This is an older model, one that never quite went away in some church groups and cultures, and is now making a comeback. Why?

The principle reason is that the model of interim ministry developed in the 1980s is no longer a good fit for many churches in the 21st century. That model was of the specially trained, “intentional” interim minister, an expert in transitional ministry. Interims were equipped with “the five tasks of interim ministry” and credentialed as specialists. The length of interim ministry periods has become longer, up to two and sometimes even three years, and interims have come to expect significantly higher compensation.

Why is this model no longer as good a fit as it once was?

First, churches today find themselves in a much more competitive environment. Many cannot afford an extended period of being “on hold” during which time both continuity and momentum are lost.

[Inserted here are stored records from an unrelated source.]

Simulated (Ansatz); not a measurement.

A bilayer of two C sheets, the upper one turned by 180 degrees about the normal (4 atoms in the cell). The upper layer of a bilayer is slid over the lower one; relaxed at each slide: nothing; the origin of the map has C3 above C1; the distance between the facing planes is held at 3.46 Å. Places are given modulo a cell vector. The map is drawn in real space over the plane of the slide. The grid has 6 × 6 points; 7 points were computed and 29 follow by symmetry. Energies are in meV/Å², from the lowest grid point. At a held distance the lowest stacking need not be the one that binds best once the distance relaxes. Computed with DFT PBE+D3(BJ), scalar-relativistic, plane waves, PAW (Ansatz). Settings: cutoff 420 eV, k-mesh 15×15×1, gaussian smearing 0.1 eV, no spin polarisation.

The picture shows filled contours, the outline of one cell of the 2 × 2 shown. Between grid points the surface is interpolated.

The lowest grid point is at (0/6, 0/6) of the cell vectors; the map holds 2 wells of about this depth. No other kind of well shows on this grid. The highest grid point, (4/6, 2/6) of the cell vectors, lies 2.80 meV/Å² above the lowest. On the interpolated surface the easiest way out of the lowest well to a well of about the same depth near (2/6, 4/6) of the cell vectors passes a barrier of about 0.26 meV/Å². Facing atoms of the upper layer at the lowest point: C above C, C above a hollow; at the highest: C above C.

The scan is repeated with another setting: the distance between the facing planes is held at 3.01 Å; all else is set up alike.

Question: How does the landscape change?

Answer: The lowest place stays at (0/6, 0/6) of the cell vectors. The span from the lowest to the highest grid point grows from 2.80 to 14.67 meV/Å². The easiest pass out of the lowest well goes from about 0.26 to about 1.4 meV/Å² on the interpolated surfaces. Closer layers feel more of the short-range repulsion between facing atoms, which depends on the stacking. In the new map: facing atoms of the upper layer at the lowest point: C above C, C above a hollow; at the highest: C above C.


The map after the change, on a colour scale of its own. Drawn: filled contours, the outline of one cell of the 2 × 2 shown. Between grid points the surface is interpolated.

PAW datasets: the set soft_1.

A second reason is that congregations are discovering that the talent pool for pastoral leaders is an increasingly shallow one. The standard denominational system for providing leaders is unreliable.

The intentional interim ministry model assumed a denominational system was relatively stable. A church could take time out, and could count on a deep pool of competent pastoral leaders to choose from when the time came. That is less and less the case. The upshot for some congregations is that they go from a two year interim to a new pastorate that is, in a sense, another (albeit unintentional and unhappy) interim. Before you know it, a once-strong congregation has been “in transition” for five or six years. Fewer congregations today can withstand such extended periods without clarity and direction.

The pastoral succession model is a more proactive one, in which congregations actively seek out the right leadership without leaving themselves wholly dependent on the usual denominational placement system. Moreover, they have the help of the incumbent, with that person’s connections and network, in doing that work.

A third reason is the quality of those doing this specialized transitional ministry. While some transitional ministers are exactly what a congregation needs, some are people who have gravitated to transitional ministry because they haven’t been successful as pastors and have found a way to mask mediocrity with the mantel of the specialist or expert.

Is the older, or a re-designed, pastoral succession model the answer? For some congregations it is. It seems to work particularly well for larger churches that depend heavily on the quality of pastoral leadership. It works well when the outgoing pastor is ending their career. It works well when that person gives his or her blessing to their successor and then gets off the stage. It works well when a congregation has the capacity to start doing the serious work of asking what kind of leadership is needed for the next chapter of its life two years before the incumbent exits instead of waiting until a year after that person is gone.

Does the pastoral succession model always work? No. No model always works. But for some congregations it is an option worth considering and may prove a better fit than the interim or transitional ministry specialist.